Permanent Resident Artist
Isabelle Desjeux is the permanent resident artist, founder of the residency inviting other artists, mentoring them in the experimental side of art, and helping them navigate the school environment.
Using the space in-between and constantly fostering collaborations with the children, Isabelle Desjeux's experiments, artworks, and exhibitions appear here and there either in the classrooms, in the studio, in her outdoor home studio, or in a gallery or a museum.
To learn more about her artistic practice, go and check her website.
THE RESIDENCY: Constant Collaboration with Children
KAYU WOOD BOIS (January 2019)
Much of Isabelle's object throughout her practice have been made from wood, either raw (branches, trunks), or recycled (old furniture, toys, boxes...), or just repurposed (old planks).
This exhibition set up for the benefit of the children includes many mechanical objects (using pulleys, wheels and handles) ready for the children to interact with.
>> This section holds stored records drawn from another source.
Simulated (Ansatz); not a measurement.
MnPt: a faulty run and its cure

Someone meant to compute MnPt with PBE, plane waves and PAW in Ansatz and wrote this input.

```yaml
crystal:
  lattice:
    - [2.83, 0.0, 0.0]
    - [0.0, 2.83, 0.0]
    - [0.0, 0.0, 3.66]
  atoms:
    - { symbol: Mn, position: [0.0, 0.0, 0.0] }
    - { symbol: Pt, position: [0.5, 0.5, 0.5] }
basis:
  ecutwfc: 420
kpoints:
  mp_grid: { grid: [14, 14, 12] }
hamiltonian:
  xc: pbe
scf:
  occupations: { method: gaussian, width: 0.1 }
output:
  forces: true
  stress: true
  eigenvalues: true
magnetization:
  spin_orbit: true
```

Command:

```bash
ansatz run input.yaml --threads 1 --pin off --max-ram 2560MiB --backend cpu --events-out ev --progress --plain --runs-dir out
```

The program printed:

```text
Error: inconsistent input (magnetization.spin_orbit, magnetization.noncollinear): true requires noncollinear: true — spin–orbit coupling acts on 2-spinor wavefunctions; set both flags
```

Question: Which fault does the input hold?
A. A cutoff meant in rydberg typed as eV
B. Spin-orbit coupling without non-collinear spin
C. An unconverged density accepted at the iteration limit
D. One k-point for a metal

Children from the classrooms have visited and been inspired to start building their own machines...
Following the exploration with the Camera Obscura outside, the Observatoire was transformed into a double camera obscura inside for much of october. The children were invited to visit, explore, and ask questions.
Surprisingly, the "Upside Down" effect was not as amazing as the surprise of seeing the image move (cars coming in, pedestrians crossing the place, trees moving...). And again the children demonstrated how they observe.
We learned about the effect of the position of the sun on the image, as well as a few things about lenses that could be used to enhance the image. Subsequently, Isabelle went to set up a camera obscura for another show in November, using the practice gained in the studio with the public.
To read Isabelle's notes about her journey through camera obscura, read her blog
In September, Isabelle brought in some giant Camera Obscura!
Isabelle Desjeux's practice is concerned with science and ways of knowing. Her installations often call upon the viewer to become the experimenter, raising their curiosity and making them ask questions. As the long-term resident at l'Observatoire, Isabelle has been working in The Blue House School environment for over 5 years, demonstrating that it is the perfect environment for her installation-in-progress and collaborations.
Set up as a provocation near the entrance of the school, Isabelle observed how the children were reacting to those large objects. She is also tried to actively collaborate with the children to explore and improve upon the cameras.
Those cameras were first shown outside the Peranakan Museum during the Night Fest, and will be ready to tour Singapore once the children have "improved" them.
Apart from looking intriguing, these cameras use old technology to provide a different way of looking at the world, as used by many renaissance painters. They will let children look at their school in a new way, and maybe lead to a new series of paintings?
The school is surrounded by so much nature that only so much of it can be tamed by the gardener. Beyond the (slightly) ordered garden, lay all the small weeds and tall lalang that give the place its serene environment.
Inside the school, the children learn, play and laugh.
The Flora and the Fauna (children!) coexist in this environment where nature is respected.
What if now we tried to make the relationship tangible by giving the weeds the voice of the children? This is what the Giggling Weeds attempts.
During the few weeks of the installation, children were invited to lend their voice to the small un-noticed plants and make them visible through an interactive installation where you can touch the plants to hear them laugh!
Imagined by Isabelle Desjeux, the experiment was run with the help of intern and team member Amelia
and Blue House School.
An earlier version of this installation was developed for Playeum in 2015.
After an invitation to show works on rubber seeds for OH! Emerald Hill 2018, Isabelle decided to collaborate with the children and the community at Blue House to create an invented field of research: Hevealogy or How to Study a Rubber Seed.
The work consisted of exposing the children to rubber pods, seeds, seedlings and leaves collected around Singapore. Quickly, their curiosity was awakened and they naturally contributed many questions which could easily pass as scientific enquiry research. The questions and stories contributed by the children and the community were collated into a script for a performance lecture. The ideas were also used to re-create a Hevealogy classroom, complete with displays, posters, observations stations... and suggesting an alternative way of doing research, solely driven by curiosity, instead of pressure from academia or the institutional world of science.
In preparing for a workshop at Esplanade, entitled "Eternal Weed Drawing", children from SK at Bleu House were invited to look, draw and activate the Eternal Drawing Paper.
Using charcoal and pencils, observing chinese violets and wild passiflower, the children collaborated on the roll of paper and enjoyed turning the handle.
While the children explored, this was also research for the artist, who observed how the children interacted with the medium at hand, the various plants on offer, and the physicality of the drawing. The resulting large scale participatory drawing was created by children at the Esplanade from the 6th to 8th of October, as part of Nature's Creatures Octoburst's series of workshops.